Research

My research investigates mass violence in ancient warfare, a phenomenon that has received little scholarly attention despite its frequent occurrence in Greek and Roman texts. My recent book, Spare No One: Mass Violence in Roman Warfare (part of the Rowman & Littlefield War and Society series) examines the Romans’ use of massacres, urban destruction, and mass enslavement during the third and second centuries BCE. The book adapts a theoretical framework from political science to examine Roman violence. While there is some disagreement among political scientists, many regard mass violence as a deliberate strategy undertaken by military and political leaders (e.g. Valentino 2004; Downes 2006; Kalyvas & Kocher 2009; Sullivan 2012; Mitchell 2015); in short, violence is a strategic response to specific historical circumstances, and is designed to achieve specific goals. Employing this “strategic perspective,” the book argues that Roman commanders employed mass violence instrumentally, to realize significant military objectives and to resolve perceived challenges encountered on campaign. Note that while Roman violence was calculated towards certain outcomes, that does not mean it was strictly “rational”: ideology, politics, and emotion could all shape the Romans’ use of mass violence in war.

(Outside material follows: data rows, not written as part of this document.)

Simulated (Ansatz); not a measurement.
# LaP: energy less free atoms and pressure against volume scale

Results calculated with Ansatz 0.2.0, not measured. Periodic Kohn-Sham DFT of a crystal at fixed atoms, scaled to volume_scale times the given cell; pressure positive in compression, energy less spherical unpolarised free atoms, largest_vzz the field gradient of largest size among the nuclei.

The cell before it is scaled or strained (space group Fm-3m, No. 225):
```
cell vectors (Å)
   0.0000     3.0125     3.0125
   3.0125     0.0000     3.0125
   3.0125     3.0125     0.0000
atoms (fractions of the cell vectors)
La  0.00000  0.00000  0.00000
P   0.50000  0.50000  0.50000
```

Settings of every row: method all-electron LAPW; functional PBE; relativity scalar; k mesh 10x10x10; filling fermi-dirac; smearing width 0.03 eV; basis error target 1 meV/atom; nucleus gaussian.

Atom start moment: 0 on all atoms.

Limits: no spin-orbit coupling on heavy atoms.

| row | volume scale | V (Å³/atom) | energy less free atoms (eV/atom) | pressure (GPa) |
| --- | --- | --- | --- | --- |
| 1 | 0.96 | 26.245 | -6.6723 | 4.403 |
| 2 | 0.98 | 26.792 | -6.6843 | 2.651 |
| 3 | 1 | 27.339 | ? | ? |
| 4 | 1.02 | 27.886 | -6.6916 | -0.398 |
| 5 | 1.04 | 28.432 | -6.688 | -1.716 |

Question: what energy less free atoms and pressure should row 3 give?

I am currently working on an article that picks up research threads from the book, and will contribute to a second monograph. This research is concerned with ancient political, diplomatic, and literary reactions to mass violence. Recent scholarship has argued that the ancient Mediterranean was an international anarchy, where there was no effective international law and no means to restrain warfare or military conduct. Yet our sources register several negative reactions to and condemnations of atrocities. Ancient authors denigrate what they regard as excessive violence, equating it with barbarism or criminality. Some Roman commanders were reportedly denounced by their political rivals for massacring or enslaving populations after their surrender. And in the Hellenistic world, especially, our sources describe substantial political and diplomatic responses to mass violence. For example, several Greek states censured the Macedonian king Philip V for enslaving and sacking cities in the Aegean, and their condemnations may have helped mobilize an anti-Macedonian coalition. And the Seleucid king, Antiochus III, made a public effort to smooth over relations with Sardis, a city in Asia Minor, after his soldiers brutally sacked it. My present project will determine whether these reactions amounted to de facto limits to acceptable military conduct despite the lack of effective international law. Ultimately it will also make steps towards a second monograph, which will explore mass violence–and military norms around the treatment of prisoners and noncombatants–in several ancient Mediterranean cultures.